You'll rarely hear anyone defend the U.S. Treasury, or the IRS in particular, but it's not geared to reverse engines, aggregate and utilize prior-year bank records to send out tens of millions of checks. They have been asked to use stale information to send out a current stimulus. Remember, tax filings have been delayed, so they don't have current information. Out of a legitimate concern for citizen privacy and to avoid the impact of a potential cyber incident, the IRS had not aggregated all of your banking data before. Had they done so, the conspiracy theorists would be making hay. There's no button that says, "send payments to all citizens with incomes under X, and stratify as incomes increase". It's a monumental undertaking. Despite that, 80 million people already have their money. The physical checks take time, printing 5 million checks a week and starting with the lowest earners. If you don't have banking information to make direct deposits on the balance of those who appear to qualify, and you have a physical constraint on how many checks you can print a week, how would you do it? For those who have changed banks, or who have had their accounts closed due to unpaid overdrafts, how would you know this was the case until you sent the electronic deposit, and then how would you remedy the situation if you now have no current record of where the citizen banks (some Libertarians, in a different scenario, might be happy about that)?
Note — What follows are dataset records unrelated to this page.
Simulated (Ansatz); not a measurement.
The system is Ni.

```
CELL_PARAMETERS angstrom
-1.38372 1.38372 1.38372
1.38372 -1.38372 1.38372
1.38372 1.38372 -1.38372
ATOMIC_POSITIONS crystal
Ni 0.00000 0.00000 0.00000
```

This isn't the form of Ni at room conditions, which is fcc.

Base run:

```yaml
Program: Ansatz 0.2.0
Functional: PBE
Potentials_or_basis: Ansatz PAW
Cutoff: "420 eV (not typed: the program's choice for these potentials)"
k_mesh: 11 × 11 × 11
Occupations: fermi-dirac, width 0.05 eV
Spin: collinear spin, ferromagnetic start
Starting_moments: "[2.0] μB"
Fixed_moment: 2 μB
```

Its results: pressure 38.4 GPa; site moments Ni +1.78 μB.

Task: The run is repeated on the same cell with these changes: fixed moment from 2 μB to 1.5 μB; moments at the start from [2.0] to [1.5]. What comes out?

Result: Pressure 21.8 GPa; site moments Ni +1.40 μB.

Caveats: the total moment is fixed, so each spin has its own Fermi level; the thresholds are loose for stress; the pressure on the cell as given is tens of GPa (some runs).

Similarly, the SBA has been under heat for a lack of responsiveness under the Payroll Protection Program. The first round of originations, around $250 billion, went off in a few weeks and represents about ten years of normal SBA volume (this is in dollars, the actual number of loans processed is far greater than tenfold). The second round is on the cusp of being finalized. Together, these loans would create the nation's fourth largest bank.
It's not making ventilators, but it's not the push of a button to print 60 million checks. I expect Treasury to beat their published estimates on printing dates, but physical check printing - and addressing the exceptions to the mass electronic transmission - will take time. The stragglers with unusual exceptions will take months, plenty of material for lazy newspaper writers to cover.